In its response Friday, Meta agreed to remove the exception from its policy. “As the board notes in this recommendation, removing the exception for ‘publicly available’ private residential information may limit the availability of this information on Facebook and Instagram when it is still publicly available elsewhere,” the company wrote. “However, we recognize that implementing this recommendation can strengthen privacy protections on our platforms.” Meta added that the policy change would be implemented “by the end of the year.”
While the company ended one exception, it agreed to relax its policy on another issue. Meta said users would be able to share photos of the exterior of private homes “when the property depicted is the focus of the news story, except when shared in the context of organizing protests against the resident.” Likewise, the company also agreed that it would allow users to share addresses of “high ranking” government officials if the property is a publicly-owned official residence, like those used by heads of state and ambassadors.

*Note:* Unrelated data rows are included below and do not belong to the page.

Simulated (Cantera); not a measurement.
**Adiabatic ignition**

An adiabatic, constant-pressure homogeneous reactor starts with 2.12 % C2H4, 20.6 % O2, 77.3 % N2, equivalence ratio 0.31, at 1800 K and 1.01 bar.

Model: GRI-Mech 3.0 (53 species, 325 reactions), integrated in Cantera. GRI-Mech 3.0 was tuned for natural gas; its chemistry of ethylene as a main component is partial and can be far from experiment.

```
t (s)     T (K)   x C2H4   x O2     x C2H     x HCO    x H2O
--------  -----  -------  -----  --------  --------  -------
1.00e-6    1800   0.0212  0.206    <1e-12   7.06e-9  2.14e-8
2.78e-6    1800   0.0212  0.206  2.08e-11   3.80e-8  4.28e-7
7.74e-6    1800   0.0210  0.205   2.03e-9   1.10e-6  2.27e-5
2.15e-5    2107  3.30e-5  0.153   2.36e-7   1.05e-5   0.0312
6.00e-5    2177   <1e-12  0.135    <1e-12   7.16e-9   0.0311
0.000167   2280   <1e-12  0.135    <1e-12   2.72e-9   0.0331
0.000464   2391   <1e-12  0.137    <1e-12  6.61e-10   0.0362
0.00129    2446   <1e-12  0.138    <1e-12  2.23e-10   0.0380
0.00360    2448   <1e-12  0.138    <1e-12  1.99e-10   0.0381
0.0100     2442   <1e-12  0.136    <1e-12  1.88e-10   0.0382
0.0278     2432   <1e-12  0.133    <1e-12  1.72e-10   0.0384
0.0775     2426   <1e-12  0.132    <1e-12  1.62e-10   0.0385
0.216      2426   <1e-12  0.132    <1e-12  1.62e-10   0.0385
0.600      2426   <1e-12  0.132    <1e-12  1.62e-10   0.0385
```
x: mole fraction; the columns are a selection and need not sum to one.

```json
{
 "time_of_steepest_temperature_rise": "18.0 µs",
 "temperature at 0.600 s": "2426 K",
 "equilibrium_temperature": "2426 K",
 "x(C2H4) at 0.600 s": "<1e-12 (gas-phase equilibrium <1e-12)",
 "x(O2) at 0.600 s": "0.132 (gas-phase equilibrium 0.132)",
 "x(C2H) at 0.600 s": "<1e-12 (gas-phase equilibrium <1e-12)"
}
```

The policy changes could have a significant impact for people facing harassment, while also allowing some information to be shared in the context of news stories or protests against elected officials.
The board had also recommended Meta revamp the way that privacy violations are reported by users and how reports are handled internally. On the reporting front, Meta said it has already started experimenting with a simpler method for reporting privacy intrusions. Previously, users had to “click through two menus” and manually search for “privacy violation,” but now the option will appear without the extra search. Meta said it will have results from the experiment “later this month" when it will decide whether to make the change permanent.
Notably, Meta declined to make another change that could make it easier for doxxing victims to get help more quickly. The company said that it would not act on a recommendation that it “create a specific channel of communications for victims of doxing” regardless of whether they are Facebook users. Meta noted that it’s already piloting some live chat help features, but said it “cannot commit to building a doxing-specific channel.”
Meta was also non-committal on a board recommendation that doxxing should be categorized as “severe” violation resulting in a temporary suspension. The company said it was “assessing the feasibility” of the suggestion and “exploring ways to incorporate elements of this recommendation.”
In addition to the substance of the policy changes, Meta’s response to the Oversight Board in this case is notable because it represents the first time the company had asked for a policy advisory opinion, received recommendations and issued a response. Typically, the board weighs in on specific moderation decisions, which can then impact the underlying policies. But Meta can also ask for help shaping broader rules, like it did with doxxing. The company has also asked for help in creating rules around its controversial “cross check” system.